Margreete’s Harbor by Eleanor Morse
Margreete’s Harbor by Eleanor Morse is one of the best books you’ll read this summer.
We meet Margreete on the morning that she sets her kitchen on fire in 1955. As much as she wishes it were not so, Margreete must acknowledge that there are going to be consequences. Margreete calls her daughter, Liddie, with the news and it does not take long for Liddie and her husband, Harry, to realize that the best solution for Margreete, and for themselves, is for their family of four to move across the country to Maine to live with Margreete.
What follows is the story of the next decade in the lives of these characters, and their family and friends. You will come to love them all. Margreete as she becomes more and more forgetful and yet so very aware. Liddie who has left her adult friends to move back to her childhood home – and the career she’d been returning to as her children were reaching a more independent age. For Harry, it is a sacrifice to leave a teaching job he loved – his new position in Maine disappointing and depressing.

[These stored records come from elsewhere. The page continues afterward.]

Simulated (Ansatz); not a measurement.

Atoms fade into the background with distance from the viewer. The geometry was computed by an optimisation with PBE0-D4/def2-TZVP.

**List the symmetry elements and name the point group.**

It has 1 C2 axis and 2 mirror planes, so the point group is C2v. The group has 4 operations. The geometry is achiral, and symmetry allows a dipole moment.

This move is a challenge for everyone – but they are all good people, doing what they think is best. There is no doubt this was the best possible way for Margreete to live the remaining years of her life – and really it is good for all as they find their own paths into a future so different than their expectations.
Margreete’s Harbor is a beautifully composed story of a marriage, and the raising of children who will one day find their own way through the turbulent 60s and beyond. Through the Vietnam War, the protests, the news casts, the death count each day. This is a story of the challenge to stay true as husband and wife age and change, one not always in tandem with the other. It is also about the acceptance that so very many things are beyond our control but what we can control is how we respond – and that responding with kindness and compassion makes life better for all.